If Israel look to herself, she cannot have one grain of hope; if she look to the law, she cannot have one ray of expectation; or if she look to an arm of flesh, none can do her good. But if Israel look “to the hills from whence cometh her help”—to God the Father, in his electing love—to God the Son, in his redeeming blood—to God the Spirit, in his sanctifying work; if Israel is thus enabled to anchor within the veil, thus to “hope in the Lord,” her hope shall not be cut off, shall not be disappointed; it shall not be as “the hope of the hypocrite,” a spider’s web, that the first gust of eternal displeasure shall for ever sweep away.

J. C. Philpot 1802-1869

17th February

“And we know that all things work together for good to them that love God,
to them who are the called according to his purpose.”
Romans 8:28

To look at all our varied circumstances; and then to believe that if we are the lovers of God, all things we experience are working together for our spiritual good, what a view does it give us of the wisdom, grace, and power of a wonder-working God! And we are to measure this good, not by what the creature thinks, but by what God himself has declared to be good in his word, and what we have felt to be good in our soul’s experience.
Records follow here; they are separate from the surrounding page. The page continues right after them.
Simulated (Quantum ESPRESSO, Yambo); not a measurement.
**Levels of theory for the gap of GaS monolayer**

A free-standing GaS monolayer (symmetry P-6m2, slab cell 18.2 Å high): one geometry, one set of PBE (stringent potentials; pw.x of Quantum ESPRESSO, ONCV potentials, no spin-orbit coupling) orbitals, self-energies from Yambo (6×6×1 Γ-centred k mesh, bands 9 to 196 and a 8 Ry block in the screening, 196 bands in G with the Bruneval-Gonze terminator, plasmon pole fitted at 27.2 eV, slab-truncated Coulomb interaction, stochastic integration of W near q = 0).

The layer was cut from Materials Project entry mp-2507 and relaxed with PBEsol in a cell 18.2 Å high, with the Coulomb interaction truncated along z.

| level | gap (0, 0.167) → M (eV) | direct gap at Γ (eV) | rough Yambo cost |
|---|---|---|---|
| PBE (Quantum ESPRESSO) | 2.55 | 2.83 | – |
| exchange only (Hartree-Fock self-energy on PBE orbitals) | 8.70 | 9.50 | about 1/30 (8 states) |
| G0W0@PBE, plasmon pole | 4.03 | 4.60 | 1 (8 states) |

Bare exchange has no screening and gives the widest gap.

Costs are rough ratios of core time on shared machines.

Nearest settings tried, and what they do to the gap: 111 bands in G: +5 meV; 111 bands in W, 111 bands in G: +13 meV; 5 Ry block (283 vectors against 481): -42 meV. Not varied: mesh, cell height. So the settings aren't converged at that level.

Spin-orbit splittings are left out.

Have your trials humbled you, made you meek and lowly? They have done you good. Have they stirred up a spirit of prayer in your bosom, made you sigh, cry, and groan for the Lord to appear, visit, or bless your soul? They have done you good. Have they opened up those parts of God’s word which are full of mercy and comfort to his afflicted people? Have they stripped off the covering that is too narrow? Have they made you more sincere, more earnest, more spiritual, more heavenly-minded, more convinced that the Lord Jesus can alone bless and comfort your soul? They have done you good. Have they been the means in God’s hand of giving you a lift in hearing the preached word, of opening your ears to hear none but the true servants of God, those who enter into a tried path, and describe a gracious experience? Have they made the Bible more precious to you, the promises more sweet, the dealings of God with your soul more prized? They have done you good.

J. C. Philpot 1802-1869

16th February

“I neither received it of man, neither was I taught it,
but by the revelation of Jesus Christ.”
Galatians 1:12

When I speak of a revelation of Christ, I am not contending for anything visionary. Dreams, voices, appearances in the air, sights and sounds, crosses in the sky, and apparitions at the bedside, I must leave to others. I believe that for the most part they are the portion of visionaries and enthusiasts, for we have all these in the visible Church of God, as well as Pharisees and hypocrites, Arminians and Antinomians. I will not indeed deny that the Lord may have wrought by them in some peculiar instances, as in the cases of Augustine and Colonel Gardiner. But taking the generality of God’s people and the ordinary mode of divine operation, the revelation of Christ to the soul is a gracious internal discovery by the power of the Spirit, revealing him to the eyes of faith.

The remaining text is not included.